Saturday, May 4, 2013

Big News


So, today was a wonderful day for me. Actually beyond wonderful. I got to hang out with two of my favorite people and chill, help out, and watch a great movie. I also got to break some news and now that I have broken the news in person to these people, I can break the news here...

It's a mix of good and bad (depending on who you ask). This is one of the harder things I will write because it's still settling in my mind. But July will be my last month in Chicago. I'm not 100% sure on the exact day I'm leaving, but as of July 2013 - I will be moving to Arizona. I have my reasons and a move has been in the making for many years, but I was always too scared to do it. Now, I've made up my mind. It sucks at the timing because I feel I was just starting to get close to more people and really open up.

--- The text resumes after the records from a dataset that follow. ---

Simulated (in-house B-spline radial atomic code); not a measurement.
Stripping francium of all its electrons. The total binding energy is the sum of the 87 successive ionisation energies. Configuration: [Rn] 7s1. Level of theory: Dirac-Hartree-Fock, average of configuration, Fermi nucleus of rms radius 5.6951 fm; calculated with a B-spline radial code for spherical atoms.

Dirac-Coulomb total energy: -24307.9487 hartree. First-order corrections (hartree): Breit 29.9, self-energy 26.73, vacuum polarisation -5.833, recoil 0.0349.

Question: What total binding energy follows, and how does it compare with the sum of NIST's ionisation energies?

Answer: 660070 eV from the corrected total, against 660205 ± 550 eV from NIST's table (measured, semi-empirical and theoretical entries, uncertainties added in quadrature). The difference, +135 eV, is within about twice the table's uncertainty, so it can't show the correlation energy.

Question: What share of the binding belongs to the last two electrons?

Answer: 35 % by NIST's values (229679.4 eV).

I have been doing my best to hold back my tears when I talk about it, but as it becomes more apparent and I'm starting to sort through things and figure out what I'm taking, it's harder to hold them back. So, if I ask you for a day to hang out, please realize that you mean something to me and I am trying to start my good-bye process with you. As it gets closer to that day, it will be harder for me to see people and that's why I will be starting soon.

I'm not sure if I will be having a going away party. I've never been good with them. I've always been one to sneak away in the middle of the night and never be seen from again. I'm trying not to do that though. So many of you have become important to me that I could never just disappear from you. Despite up and downs, despite how uncertain our relations are to one another, despite any hurt there might be - there are a few of you that I love with all my heart and I want to spend time with you and clear the air.

I posted this on my Fetlife and I feel more comfortable continuing on here. This is one of the hardest things I have ever done in my life. Not only am I moving and leaving my life in Chicago behind, but I'm going by myself. I have always had a significant other waiting for me when I thought I was moving, but this time is different. I'll be staying with a friend and his wife, but I am on my own. I will have no real family to call up if I'm in trouble. I will have no one there to cuddle with and who will give me a kiss on the forehead when I need it badly. I get that some people are going to be a phone call or a text away to talk to, and that helps immensely, but there will be no one else there. I have to start from scratch again. Just as I'm getting settled in and finding my place in a group of friends, I am leaving. I wonder if that's the best.

This is a big, scary step for me. But I know that I need to do this.